I have a passion for helping others. If you know anything about my story then you know I grew up with a lot of challenges and a lot of personal sadness. I have been receiving help from others for a very long time now. I think it is important to give back which has never created a problem for me, including now. I have decided to take 100% of the profits I have amassed from my book sales and give it to small black businesses in my community, especially those owned by women. Don't worry I have not gone crazy. I am sowing a seed and not doing anything I have not thought through.

The first business I identified is a small cupcake shop in East Point, GA. I only know it by driving by in a predominantly African American section of town. My mother loved to bake so I thought this first blessing would be done in honor of her. So very soon I will ambush this small cupcake shop with video in hand. I will learn more about them, hopefully fit in a tasting or two, then leave a financial love token. Of course I will share the video with all of you. Perhaps you will visit this small shop and get some cupcakes to take home.

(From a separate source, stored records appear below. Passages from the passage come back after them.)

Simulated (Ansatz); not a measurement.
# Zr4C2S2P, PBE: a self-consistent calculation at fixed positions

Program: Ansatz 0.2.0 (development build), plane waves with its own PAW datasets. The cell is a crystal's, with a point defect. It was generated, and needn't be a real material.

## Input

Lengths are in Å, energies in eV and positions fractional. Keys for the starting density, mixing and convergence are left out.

My hope is what I am doing will spread. Perhaps this cupcake shop will pay it forward one day. In any case, I am trusting my heart. We all need to support one another especially now.  I am willing to do my part to get something positive and tangible going in a community I love and believe in. I will continue giving until my profits run out.

Won't you help me by identifying other small businesses who might need similar exposure and blessing? LADETRA@NOBLEINSIGHT.COM

To God be the glory! To whom much is given, much is expected.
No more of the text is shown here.